Market Implications of Higher Interest Rates
Production is the engine that powers an economy and enables wealth-building. Capital is the fuel on which the engine of production runs, which we’ll call dollars. Interest rates represent the cost of dollars, meaning, the “rent-rate” to place dollars in the hands of producers to keep businesses producing. It is financially beneficial for businesses to borrow dollars only when the borrowed dollars are invested productively (after expenses, taxes, and inflation). In a “cash-only” society, interest rates wouldn’t matter so much, but in a highly indebted society, such as America and the world today, they are the most influential factor. That’s why the rate on the 10 Year Treasury bond is widely regarded as the barometer of the global financial system.
The artificially easy borrowing conditions and artificially low interest rates fueled by ‘Fed’ manipulations over the past two decades, culminating in 5,000 year low rates of 0% from 2020-2022,¹ resulted in the biggest debt load America has ever carried, both nominally and proportionately in certain respects. Joel Litman, founder of “Altimetry”, and a respected forensic accountant on Wall Street, recently revealed deep concerns for the U.S. economy and stock market for the next 24-36 months due to the following converging factors:
$4 trillion in U.S. corporate debt, the majority of which must be refinanced, will mature in the next 36 months.

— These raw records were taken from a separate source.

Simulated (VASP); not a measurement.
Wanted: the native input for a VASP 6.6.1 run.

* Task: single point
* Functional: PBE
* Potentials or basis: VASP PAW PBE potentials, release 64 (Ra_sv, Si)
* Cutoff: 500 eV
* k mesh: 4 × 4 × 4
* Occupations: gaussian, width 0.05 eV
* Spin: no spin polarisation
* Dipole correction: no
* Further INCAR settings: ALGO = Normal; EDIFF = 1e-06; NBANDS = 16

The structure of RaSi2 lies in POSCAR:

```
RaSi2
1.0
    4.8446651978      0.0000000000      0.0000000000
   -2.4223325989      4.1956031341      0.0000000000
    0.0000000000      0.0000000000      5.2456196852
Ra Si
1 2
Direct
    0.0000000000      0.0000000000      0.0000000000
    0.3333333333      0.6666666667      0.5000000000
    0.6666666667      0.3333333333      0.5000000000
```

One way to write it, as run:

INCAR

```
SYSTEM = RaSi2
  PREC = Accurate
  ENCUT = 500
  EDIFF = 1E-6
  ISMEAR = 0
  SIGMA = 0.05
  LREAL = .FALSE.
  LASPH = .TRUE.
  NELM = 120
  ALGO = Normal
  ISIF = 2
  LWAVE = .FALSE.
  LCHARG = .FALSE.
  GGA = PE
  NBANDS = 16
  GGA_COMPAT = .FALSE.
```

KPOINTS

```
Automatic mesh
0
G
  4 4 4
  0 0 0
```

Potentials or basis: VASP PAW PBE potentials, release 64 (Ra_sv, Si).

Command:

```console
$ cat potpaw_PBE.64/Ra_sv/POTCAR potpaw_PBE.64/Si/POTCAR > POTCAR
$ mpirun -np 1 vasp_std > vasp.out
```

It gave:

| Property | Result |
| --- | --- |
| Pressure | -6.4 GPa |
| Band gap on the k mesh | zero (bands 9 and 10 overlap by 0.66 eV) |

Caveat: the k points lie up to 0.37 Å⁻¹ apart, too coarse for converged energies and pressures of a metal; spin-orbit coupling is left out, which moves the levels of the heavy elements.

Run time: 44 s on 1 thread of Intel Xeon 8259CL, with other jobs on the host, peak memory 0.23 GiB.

A significant portion of this debt is of low credit quality.
Lending institutions are struggling to make a profit in the present interest rate environment and are tightening lending standards.
The majority of this debt will roll to a significantly higher interest rate than the rate at which it was last financed.²
The implications of this unique credit market challenge include:
Small companies are at a disadvantage due to difficulty or inability to issue their own bonds, and must go to the general credit market, often at higher rates, to obtain financing.
Many corporations, both large and small, with questionable balance sheets, may fail to obtain financing and be forced into bankruptcy.
Profitability for companies renewing debt at a higher rate will likely be reduced. It’s unlikely Wall Street’s earnings estimates have fully priced-in this issue.
Higher ‘risk free’ interest on savings attracts investment dollars away from stocks, which can be volatile and at times unpredictable, to safer securities, like Treasuries, CD’s, and Money Funds.
Prudent considerations regarding this credit market challenge are:
Evidence of a crisis has not materialized, many credible investors remain bullish on stocks, and this is not a cause to panic-sell stocks.
Focus on big companies with strong balance sheets that have pricing power.
Maintain stop-losses on a meaningful portion of your equity exposure in an effort to mitigate risk.
Get a competitive interest rate on all cash savings. Do not accept less than the going rate.
If present market volatility is keeping you up at night, trim equity exposure to your comfort zone. Make sure your portfolio has sufficient cash to meet 36 months of planned distributions.
Maintain a long-term perspective on your ownership of great businesses, and if you are able, reinvest all dividends.
I liken the decision to trust a collection of bankers with such incredible powers to hiring a very expensive, very bad mountain guide to lead a very dangerous climb. On the other hand, with the dollar lacking any immediate viable threat to its global dominance, America will survive this credit market challenge, and will likely emerge in a relatively short period to an environment that is quite favorable to business and investing.
Think about it, and may God bless your financial decision-making, Shaun.
“Honor the Lord from your wealth and from the first of all your produce; so your barns will be filled with plenty and your vats will overflow with new wine.” ~Proverbs 3:9-10
1 FRED, Economic Data, St. Louis Fed, October 20, 2023
https://fred.stlouisfed.org/series/FEDFUNDS
2 Joel Litman Webex Presentation by private invitation, October, 2023
The opinions voiced in this material are general, are not intended to provide specific recommendations, and do not necessarily reflect the views of LPL Financial.